Let’s say I want to evaluate an algorithmic Texas Hold’em player against a field of algorithmic opponents.
The simplest approach I could take would be pure monte-carlo: run the strategy for 100 million hands and see how it does. This works, but wastes compute.
Alternatively, I could use the importance sampled approach:
Start with 100,000 pre-flop scenarios (i.e., all players have received their pocket cards, button position is fixed, no community cards yet)
Do 100 rollouts from each scenario
Most rollouts won’t be “interesting” (e.g., player has 7-2o UTG, player folds every time → EV = 0BB). If the simulation hits these states, you can say with high confidence how they’ll turn out, so additional rollouts won’t significantly change your EV estimate—you’ve effectively “locked in” your EV for the “boring” parts of the pre-flop possibility space.

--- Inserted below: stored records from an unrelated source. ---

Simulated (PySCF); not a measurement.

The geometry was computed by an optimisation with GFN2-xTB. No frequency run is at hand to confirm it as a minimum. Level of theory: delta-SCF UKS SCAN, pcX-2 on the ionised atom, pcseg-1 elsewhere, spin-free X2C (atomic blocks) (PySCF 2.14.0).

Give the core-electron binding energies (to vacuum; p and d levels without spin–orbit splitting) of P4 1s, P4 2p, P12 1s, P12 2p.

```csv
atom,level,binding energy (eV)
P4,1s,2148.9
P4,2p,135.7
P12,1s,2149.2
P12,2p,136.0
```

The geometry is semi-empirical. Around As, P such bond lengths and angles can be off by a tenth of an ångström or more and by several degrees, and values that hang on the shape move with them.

Pick the 10,000 highest-variance preflop scenarios. These are cases where your player doesn’t always fold, and opponents didn’t all fold to your player’s raise). e.g.
AA in position where you 3-bet and everyone folds → consistently +3BB.
KQs facing a 3-bet → sometimes win big, sometimes lose big → super high variance
Run 1,000 rollouts for each of these high-variance scenarios.
Figure out which flops generate the highest variance over those 1,000 rollouts.
If your player completely missed the flop while another player connected and bet aggressively, your player will fold every time—low variance, predictable EV.
If your player flopped two pair or your opponent is semi-bluffing a draw, those are high-variance situations where additional rollouts provide valuable information.
Etc etc through each major decision point in the game
By skipping rollouts once I know what the outcome is likely to be, I can focus a lot more compute on the remaining scenarios and come to a much more precise estimate of EV (or whatever other metric I care about).
Would this help with the simulation goal hypothesized in the OP? It’s asking how often different types of AGIs would be created. A lot of the variance is probably carried in what sort of species and civilization is making the AGI, but some of it is carried by specific twists that happen near the creation of AGI. Getting a president like Trump and having him survive the (fairly likely) assasination attempt(s) is one such impactful twist. So I guess sampling around those uncertain impactful twists would be valuable in refining the estimate of, say, how frequently a relatively wise and cautious species would create misaligned AGI due to bad twists and vice-versa.
Let’s say I want to evaluate an algorithmic Texas Hold’em player against a field of algorithmic opponents.
The simplest approach I could take would be pure monte-carlo: run the strategy for 100 million hands and see how it does. This works, but wastes compute.
Alternatively, I could use the importance sampled approach:
Start with 100,000 pre-flop scenarios (i.e., all players have received their pocket cards, button position is fixed, no community cards yet)
Do 100 rollouts from each scenario
Most rollouts won’t be “interesting” (e.g., player has 7-2o UTG, player folds every time → EV = 0BB). If the simulation hits these states, you can say with high confidence how they’ll turn out, so additional rollouts won’t significantly change your EV estimate—you’ve effectively “locked in” your EV for the “boring” parts of the pre-flop possibility space.
Pick the 10,000 highest-variance preflop scenarios. These are cases where your player doesn’t always fold, and opponents didn’t all fold to your player’s raise). e.g.
AA in position where you 3-bet and everyone folds → consistently +3BB.
KQs facing a 3-bet → sometimes win big, sometimes lose big → super high variance
Run 1,000 rollouts for each of these high-variance scenarios.
Figure out which flops generate the highest variance over those 1,000 rollouts.
If your player completely missed the flop while another player connected and bet aggressively, your player will fold every time—low variance, predictable EV.
If your player flopped two pair or your opponent is semi-bluffing a draw, those are high-variance situations where additional rollouts provide valuable information.
Etc etc through each major decision point in the game
By skipping rollouts once I know what the outcome is likely to be, I can focus a lot more compute on the remaining scenarios and come to a much more precise estimate of EV (or whatever other metric I care about).
Thanks, I get it now.
Would this help with the simulation goal hypothesized in the OP? It’s asking how often different types of AGIs would be created. A lot of the variance is probably carried in what sort of species and civilization is making the AGI, but some of it is carried by specific twists that happen near the creation of AGI. Getting a president like Trump and having him survive the (fairly likely) assasination attempt(s) is one such impactful twist. So I guess sampling around those uncertain impactful twists would be valuable in refining the estimate of, say, how frequently a relatively wise and cautious species would create misaligned AGI due to bad twists and vice-versa.
Hm.
New EA cause area just dropped: Strategic variance reduction in timelines with high P(doom).
BRB applying for funding
Great example!